Insufficient Gibbs Sampling

The InsufficientGibbs package offers functionalities for sampling from posterior parameters when only robust and insufficient statistics of the data are available. A comprehensive explanation of the underlying theory can be found in the associated paper on the arXiv. Additionally, the code responsible for generating all figures presented in the paper is located in the figures folder.

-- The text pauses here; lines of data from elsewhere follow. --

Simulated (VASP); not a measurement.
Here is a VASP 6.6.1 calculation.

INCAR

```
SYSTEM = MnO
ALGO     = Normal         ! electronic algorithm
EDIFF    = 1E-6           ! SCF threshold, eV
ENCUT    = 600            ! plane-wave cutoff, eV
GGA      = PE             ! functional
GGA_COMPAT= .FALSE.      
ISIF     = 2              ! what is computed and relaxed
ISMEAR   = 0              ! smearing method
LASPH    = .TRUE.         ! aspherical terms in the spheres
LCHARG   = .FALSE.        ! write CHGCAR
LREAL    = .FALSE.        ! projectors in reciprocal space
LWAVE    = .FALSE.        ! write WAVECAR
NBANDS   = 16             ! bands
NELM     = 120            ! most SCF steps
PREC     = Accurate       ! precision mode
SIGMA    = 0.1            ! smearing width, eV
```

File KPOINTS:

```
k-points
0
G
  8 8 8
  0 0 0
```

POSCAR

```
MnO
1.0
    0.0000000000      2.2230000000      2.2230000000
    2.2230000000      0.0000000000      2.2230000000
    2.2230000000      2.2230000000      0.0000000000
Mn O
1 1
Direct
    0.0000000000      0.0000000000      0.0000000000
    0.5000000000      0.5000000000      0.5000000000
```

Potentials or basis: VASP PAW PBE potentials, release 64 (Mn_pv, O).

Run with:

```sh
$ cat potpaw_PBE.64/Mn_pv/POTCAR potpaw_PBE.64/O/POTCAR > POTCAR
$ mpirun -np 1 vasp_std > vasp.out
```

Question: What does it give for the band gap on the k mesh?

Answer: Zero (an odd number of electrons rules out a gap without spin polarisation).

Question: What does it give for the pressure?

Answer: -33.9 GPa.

Abstract • Install • Tutorial • Examples • Add new distributions/models

Abstract

In some applied scenarios, the availability of complete data is restricted, often due to privacy concerns; only aggregated, robust and inefficient statistics derived from the data are made accessible. These robust statistics are not sufficient, but they demonstrate reduced sensitivity to outliers and offer enhanced data protection due to their higher breakdown point. We consider a parametric framework and propose a method to sample from the posterior distribution of parameters conditioned on various robust and inefficient statistics: specifically, the pairs (median, MAD) or (median, IQR), or a collection of quantiles. Our approach leverages a Gibbs sampler and simulates latent augmented data, which facilitates simulation from the posterior distribution of parameters belonging to specific families of distributions. A by-product of these samples from the joint posterior distribution of parameters and data given the observed statistics is that we can estimate Bayes factors based on observed statistics via bridge sampling. We validate and outline the limitations of the proposed methods through toy examples and an application to real-world income data.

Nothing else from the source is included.